The Supreme Court's ruling in Lawrence v. Texas (the sodomy case) is a veritable gold mine for liberals and the shifting values they hold dear.
Not many conservatives I know have any desire to see the sodomy laws of any state enforced against homosexual behavior within the confines of one's private residence. But the Supreme Court's opinion had little to do with protecting that kind of privacy and much more to do with legitimizing homosexuality, moral relativism and the concept of the Constitution as an evolving document. And for good measure, the Court also took a gratuitous swipe at American sovereignty in the process.
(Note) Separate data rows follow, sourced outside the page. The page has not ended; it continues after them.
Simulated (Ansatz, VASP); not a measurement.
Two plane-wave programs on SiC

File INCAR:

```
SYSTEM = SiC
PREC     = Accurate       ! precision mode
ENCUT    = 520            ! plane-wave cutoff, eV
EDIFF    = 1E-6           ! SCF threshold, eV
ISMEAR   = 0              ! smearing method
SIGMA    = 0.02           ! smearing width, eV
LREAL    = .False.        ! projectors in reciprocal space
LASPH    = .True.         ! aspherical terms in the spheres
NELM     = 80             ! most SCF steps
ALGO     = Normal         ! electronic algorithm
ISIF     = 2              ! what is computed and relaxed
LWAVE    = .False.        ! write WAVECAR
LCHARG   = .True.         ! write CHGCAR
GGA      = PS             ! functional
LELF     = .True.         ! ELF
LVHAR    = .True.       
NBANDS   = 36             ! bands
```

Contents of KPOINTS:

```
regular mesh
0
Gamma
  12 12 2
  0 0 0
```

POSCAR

Sure, Justice Anthony Kennedy talked about privacy, and his reasoning could have disastrous consequences if applied to its logical conclusion, as Senator Rick Santorum correctly warned. But "privacy" is hardly what was motivating the majority. The Court was determined to make a statement endorsing homosexuality as a status, not just homosexual behavior. This is profound and far ranging, but part of a continuing progression of cases sanctioning homosexuals as a protected class. The Court in Romer v. Evans (1996), for example, struck down a Colorado statute that prohibited granting special protection to homosexuals under state antidiscrimination laws.
In his majority opinion, Justice Kennedy criticized (before overruling) the 1986 Supreme Court case of Bowers v. Hardwick, in which the Court validated a state sodomy law, for demeaning the homosexual relationship. "To say that the issue in Bowers was simply the right to engage in certain sexual conduct demeans the claim the individual put forward, just as it would demean a married couple were it to be said marriage is simply about the right to have sexual intercourse." And, "(The) continuance (of the Bowers case) as precedent demeans the lives of homosexual persons."
I am not disputing that a criminal statute outlawing sodomy between homosexuals demeans the homosexual relationship -- of course it does, and it's intended to. Until relatively recently our society openly disapproved of such relationships. But it is equally true that the Court's language legitimizes such relationships -- and is intended to. Had the Court merely intended to protect the homosexual act within the home it wouldn't have addressed the "demeaning of the homosexual relationship." The Court also acknowledged the "dignity" of homosexuals "as free persons."